NASCAR Revamps Qualifying Format

Article Written By: Chris Caraveo

Robert Laberge/Getty Images for Texas Motor Speedway

Robert Laberge/Getty Images for Texas Motor Speedway

NASCAR announced a brand new qualifying system Wednesday in an attempt to create a more appealing experience for everyone involved, especially fans who come to the track to watch the session. Instead of seeing one car make left turns for two laps, fans will get to watch multiple cars at the same time as a result of the new NASCAR qualifying format.

“Heck, I’m all for anything that makes it fun not only (for) the fans but the drivers and teams, too,” said driver Clint Bowyer of Michael Waltrip Racing, via Fox Sports. “This is really going shake things up on Fridays — in a good way. I’m all for it. It’s time we go out and get the 5-hour Energy Toyota a darn pole.”

The top three series in NASCAR, Sprint Cup, Nationwide, and Camping World Truck, will adhere to the system.
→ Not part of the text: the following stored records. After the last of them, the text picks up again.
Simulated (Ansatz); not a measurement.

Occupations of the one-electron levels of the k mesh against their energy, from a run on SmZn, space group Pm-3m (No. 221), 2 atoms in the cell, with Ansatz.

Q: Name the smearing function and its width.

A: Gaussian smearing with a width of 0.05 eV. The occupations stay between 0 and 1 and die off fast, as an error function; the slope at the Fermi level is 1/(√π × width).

Here is a quick rundown of the new format:

Tracks 1.25 miles or greater

– All cars will have 25 minutes to log in at least one lap. The 24 fastest cars advance to the second round. Drivers not advancing will fill positions 25-43.

– The 24 cars in the second round will have 10 minutes to record a lap time. The top 12 will advance to the final round. Positions 13-24 are filled by the remaining cars.

– The 12 cars in the final round will complete the starting lineup with a five-minute session.

Tracks less than 1.25 miles

– Unlike at tracks 1.25 miles or greater, the second round will not be in effect. The first round will go for 30 minutes, and the 12 fastest drivers will advance to the final round.

– They will then have 10 minutes in the final round to run at least one timed lap.

Fortunately the Daytona 500 qualifying format will not be changed. There will still be regular qualifying and the two Duels will take place.

Also, non-points races will not be affected by the changes. This is good news for the All-Star Race in Charlotte, which already has its own unique qualifying rules.

The new style goes beyond what the Sprint Cup and Nationwide Series had used previously for road-course qualifying. Instead of having separate groups running laps all cars will have simultaneous access to the track.

It will be interesting to see what teams do during each round. They will most likely be concerned with spacing and could devise plans–especially in the 25 or 30 minute first round–of when they will send their cars out.

The season has yet to begin but these changes have already brought excitement and anticipation for some racing.